Screenwriting Best Practices
Most screenplays don’t fail because the idea is bad. They fail because the execution gets in the way of the story.
When someone is reading a script, whether it’s an actor, producer, or executive, anything that pulls them out of the narrative works against you. A lot of that friction comes from small, technical choices that feel minor but add up fast.
I’ve heard that most executives want to see more white on every page because the more ink there is, the more expensive the budget is going to be. Yet I also hear that actors immediately look for their lines, trying to find the coveted award winning monologue that spans two pages.
Here are a few screenwriting best practices I’ve learned over the years that help keep the focus where it belongs: on the story.

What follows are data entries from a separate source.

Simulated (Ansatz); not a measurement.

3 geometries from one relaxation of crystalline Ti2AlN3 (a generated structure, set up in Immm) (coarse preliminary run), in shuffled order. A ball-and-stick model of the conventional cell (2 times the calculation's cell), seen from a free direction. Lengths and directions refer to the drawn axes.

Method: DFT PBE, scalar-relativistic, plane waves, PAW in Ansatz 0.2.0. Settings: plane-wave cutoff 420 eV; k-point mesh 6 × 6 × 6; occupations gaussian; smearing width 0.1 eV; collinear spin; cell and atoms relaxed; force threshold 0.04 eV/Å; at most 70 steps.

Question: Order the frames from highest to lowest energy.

Parenthetical’s: Use Them Like Salt
The way you us parenthetical’s are the quickest way to reveal your maturity of a writer. .
They aren’t inherently bad, but they are often overused. Most of the time, they’re doing the job that the dialogue or action should already be doing. No one likes micro-directing. If you are writing a script that you will be directing, than you can be a little more fast and loose with this. But if you are writing a script to be produced and directed by someone else, they won’t need your directing input.
If you find yourself stacking parenthetical’s, you’re probably trying to control the performance too tightly.
Instead of telling an actor how to say something, ask yourself if the line itself is doing enough work. When a parenthetical is necessary, it should clarify intention, not dictate delivery.
If the emotion is obvious, cut it. Trust that the actor will bring their performance from an authentic place.
Let your actor discover the way they will perform the line.
Widow and Orphan Words: Formatting Matters
Widow and orphan words usually show up unintentionally, single words stranded at the top or bottom of a page due to formatting.
While they might seem harmless, they interrupt the visual flow of the script and can pull a reader out of the experience. In professional reads, they often come across as sloppy rather than stylistic.
I’ll be honest. I just learned about this. I have been writing for 15+ years and never thought about this. I am currently developing a feature, and in final revisions for the script, and just did a pass removing orphan words. Not only did it force me to tighten up action lines, it cut 3 PAGES out of the script.
This doesn’t mean you can never isolate a word. It means you should only do it on purpose.
If a single word is standing alone, ask yourself:
Is this intentional emphasis?
Or did the formatting do this accidentally?
If it’s accidental, fix it. Tighter writing is confident writing.
Orphan words tend to happen in your first draft.
Show, Don’t Tell (The Hardest Rule to Follow)
This is the rule everyone knows and still struggles with.
“Show, don’t tell” doesn’t mean avoiding dialogue. It means avoiding explanation. If a character has to explain how they feel, chances are the scene hasn’t earned it yet.
My first garbage draft a lot of my dialogue is exposition heavy. When I begin the rewrite the process, I go through it scene by scene, examining each line. I challenge myself, to discover ways to say the line, or inform the audience without actually saying it.
Look for moments where behavior can replace dialogue:
A choice instead of a confession
An action instead of a monologue
A reaction instead of an explanation
Subtext is where story lives. If everything is said out loud, there’s nothing for the audience to discover.
Final Thought
Great screenwriting isn’t about showing off how well you write. It’s about disappearing behind the story.
The best scripts feel effortless to read, not because they were easy to write, but because every choice was intentional.
When in doubt, simplify. When tempted to explain, cut. And when the page gets noisy, remember: the goal is momentum, not perfection.